Cross-Language AST

One engine, every language. How Aura stays language-agnostic without losing precision.

Overview

A merge engine that handles only one language is a toy. Real repositories are polyglot: a TypeScript frontend calls a Rust backend which deploys via YAML to a Kubernetes cluster configured by JSON, with Python scripts for data migration and Go services for edge workers. Conflict on any of those files is equally painful, and a tool that helps with one but fails on the others is not a tool — it is an inconvenience.
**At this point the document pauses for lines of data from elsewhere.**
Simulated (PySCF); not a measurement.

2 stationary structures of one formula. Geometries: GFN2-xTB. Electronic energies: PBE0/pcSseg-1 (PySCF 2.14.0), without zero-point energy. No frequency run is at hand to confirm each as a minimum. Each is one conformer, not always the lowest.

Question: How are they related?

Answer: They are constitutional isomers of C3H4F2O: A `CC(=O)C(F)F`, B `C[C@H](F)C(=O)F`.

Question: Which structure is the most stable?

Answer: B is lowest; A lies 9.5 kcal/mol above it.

Aura's merge engine is built as a small language-agnostic core surrounded by per-language adapters. The core knows about nodes, identities, deltas, and conflicts. The adapters know how to parse a specific language, assign stable identities to its declarations, and pretty-print the result. Adding a language is mostly adapter work; the merge algorithm itself never changes.

This page documents the current language matrix, how adapters are structured, how health is reported, and what it takes to add a new language.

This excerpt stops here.